Thats not fair! You didn't read the report. The scores are all normalized to reflect the new scoring. This is an apples to apples comparison. About 5 years ago, they changed the way they score the SAT, so the same performance would go up by about 100 points. So no, things aren't really better.
My understanding is as Koblenz indicates; a 516 SAT score today is not the same as a 516 SAT score in 1967. Today's students take a different test designed to get the same test results. i.e. - if the scores drop over the years, can't be the students - it's gotta be that the test is wrong. However, if you have data indicating how the scores have been normalized after they have changed the test- please post. Thanks.
I don't know why good news about education is getting all this negative response!
In the SAT link, it discusses the score changes and states that the scores were normalized to be consistent with past scores. Anyway, the scoring change occurred in 1995 and the SAT scores have risen consistently since then with the exact same scoring.
Someone asked about verbal. The SAT gains are smaller, but still there. This is from the DEA's website
http://nces.ed.gov/programs/coe/2003/section2/indicator10.asp and says that only 3 countries out of 38 were better than the US on international reading comparisons.
This is the newspaper article that turned me on to this good news:
http://www.bayarea.com/mld/cctimes/6621573.htm. It says in part "The nation's high school class of 2003 achieved the highest score on the math section of the SAT in at least 36 years - a gain attributed to greater enrollment in advanced math and science courses and the proliferation of high-tech gadgets and computers.

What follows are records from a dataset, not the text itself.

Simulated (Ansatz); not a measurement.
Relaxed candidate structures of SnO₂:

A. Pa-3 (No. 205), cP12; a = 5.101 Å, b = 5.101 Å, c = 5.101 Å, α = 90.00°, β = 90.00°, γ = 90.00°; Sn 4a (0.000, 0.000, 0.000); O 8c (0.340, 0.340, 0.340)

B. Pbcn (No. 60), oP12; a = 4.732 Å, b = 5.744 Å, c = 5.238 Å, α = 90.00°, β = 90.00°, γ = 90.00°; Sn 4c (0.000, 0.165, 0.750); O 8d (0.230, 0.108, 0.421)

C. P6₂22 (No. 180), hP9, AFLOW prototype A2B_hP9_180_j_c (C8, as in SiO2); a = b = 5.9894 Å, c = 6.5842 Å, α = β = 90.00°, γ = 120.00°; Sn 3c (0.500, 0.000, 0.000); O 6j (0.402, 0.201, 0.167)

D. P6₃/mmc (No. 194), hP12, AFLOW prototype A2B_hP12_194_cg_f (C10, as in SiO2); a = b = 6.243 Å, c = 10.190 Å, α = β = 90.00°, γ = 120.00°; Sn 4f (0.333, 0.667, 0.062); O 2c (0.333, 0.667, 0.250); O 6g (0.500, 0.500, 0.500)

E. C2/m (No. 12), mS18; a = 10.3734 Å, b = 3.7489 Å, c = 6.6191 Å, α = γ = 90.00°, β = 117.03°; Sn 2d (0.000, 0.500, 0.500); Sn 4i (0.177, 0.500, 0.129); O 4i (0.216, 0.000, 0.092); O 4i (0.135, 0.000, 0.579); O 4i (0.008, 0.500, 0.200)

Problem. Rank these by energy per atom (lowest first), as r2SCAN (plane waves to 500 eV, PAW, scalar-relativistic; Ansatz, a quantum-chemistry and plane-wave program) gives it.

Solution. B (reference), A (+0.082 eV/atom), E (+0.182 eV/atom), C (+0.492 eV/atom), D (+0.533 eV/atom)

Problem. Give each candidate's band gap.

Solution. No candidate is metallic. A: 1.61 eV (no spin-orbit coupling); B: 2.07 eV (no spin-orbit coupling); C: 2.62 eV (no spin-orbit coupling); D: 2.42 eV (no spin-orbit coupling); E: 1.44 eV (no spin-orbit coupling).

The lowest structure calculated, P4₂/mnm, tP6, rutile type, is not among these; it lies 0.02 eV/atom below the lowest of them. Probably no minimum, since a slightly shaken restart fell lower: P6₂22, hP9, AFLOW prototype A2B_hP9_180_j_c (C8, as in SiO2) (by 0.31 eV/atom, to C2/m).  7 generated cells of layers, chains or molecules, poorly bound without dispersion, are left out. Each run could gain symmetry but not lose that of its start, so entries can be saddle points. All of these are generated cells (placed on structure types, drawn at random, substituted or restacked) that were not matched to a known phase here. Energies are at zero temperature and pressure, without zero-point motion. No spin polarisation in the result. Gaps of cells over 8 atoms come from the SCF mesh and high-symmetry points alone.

Students' scores in the verbal section of the test hit a 16-year high.
The College Board, which owns the nation's most popular college entrance exam, said Tuesday that this year's high school graduates had an average cumulative score of 1,026 points on the SAT, up six points from 2002.
Both the average math (519) and verbal (507) scores were up three points from last year."
(Note - previous scores I described were from 2002; these are even higher in 2003)
Again, this is positive news about America. We should be celebrating these recent gains.
They changed the scoring - look it up. Formerly very impressive numbers are just average today. Why did they change? I guess to not hurt anyone's feelings.